Why this story matters:
A year ago a proposal circulated to reduce the maximum blood alcohol limit in Malta, which is the most generous in the EU. However, the project was widely deemed too 'radical'.
Additionally, the Times of Malta reported that a 2010 Eurobarometer study found 99% of Maltese drivers had no idea what the limit was, and 17% of local motorists drank every day.
“There is no conviction in Malta that drinking and driving do not go together. This is not because education or social campaigning is lacking. It is purely a question of police enforcement. The laws are there, but no one cares!”
said Francis J. Vassallo in The Times of Malta.
Two years ago, Vassalo, a survivor of a minor crash caused by a drunk driver, called on the authorities to take a stricter approach towards driving under the influence, suggesting road blocks during festive occasions.
In December 2017, a driving penalty point system was extended to all drivers. Two were caught drink-driving on Christmas Eve. However, despite over 1,800 checks, no one was caught on New Year's Eve. The police did not say how many drivers were breathalyzed. Police from the traffic section and from the Administrative Law Enforcement and dogs section carried out inspections on various roads in Malta.

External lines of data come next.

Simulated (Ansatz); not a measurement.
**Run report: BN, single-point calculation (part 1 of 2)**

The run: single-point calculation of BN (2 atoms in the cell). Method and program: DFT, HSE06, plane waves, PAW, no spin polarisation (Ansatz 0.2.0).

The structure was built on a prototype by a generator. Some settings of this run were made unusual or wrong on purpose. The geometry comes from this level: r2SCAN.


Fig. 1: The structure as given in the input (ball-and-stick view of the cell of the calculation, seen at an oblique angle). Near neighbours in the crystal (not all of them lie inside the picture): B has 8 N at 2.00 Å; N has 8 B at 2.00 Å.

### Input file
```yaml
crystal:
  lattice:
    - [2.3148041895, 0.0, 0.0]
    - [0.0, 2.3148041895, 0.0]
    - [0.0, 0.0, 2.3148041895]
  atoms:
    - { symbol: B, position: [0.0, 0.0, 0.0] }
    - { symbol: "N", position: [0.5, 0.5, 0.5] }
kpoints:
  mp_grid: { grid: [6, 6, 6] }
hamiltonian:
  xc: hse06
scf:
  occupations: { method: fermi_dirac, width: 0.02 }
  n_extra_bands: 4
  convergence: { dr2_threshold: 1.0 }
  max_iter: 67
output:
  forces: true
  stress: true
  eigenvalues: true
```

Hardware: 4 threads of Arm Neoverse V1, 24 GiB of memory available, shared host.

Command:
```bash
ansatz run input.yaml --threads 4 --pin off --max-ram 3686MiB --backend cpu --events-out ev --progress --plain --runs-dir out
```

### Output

Is it a mere coincidence or have the Maltese finally learned a lesson?
Details from the story:
- Along with the UK, Malta has the most generous blood alcohol content limit in the EU at 0.8 g/l.
- A governmental policy proposal suggests lowering it to 0.5 g/l (the EU average) and establishing zero alcohol tolerance for bus and taxi drivers on duty. The proposal was deemed 'radical'.
- During the holiday season, 755 drivers were inspected on Christmas Eve and 1,832 on New Year's Eve.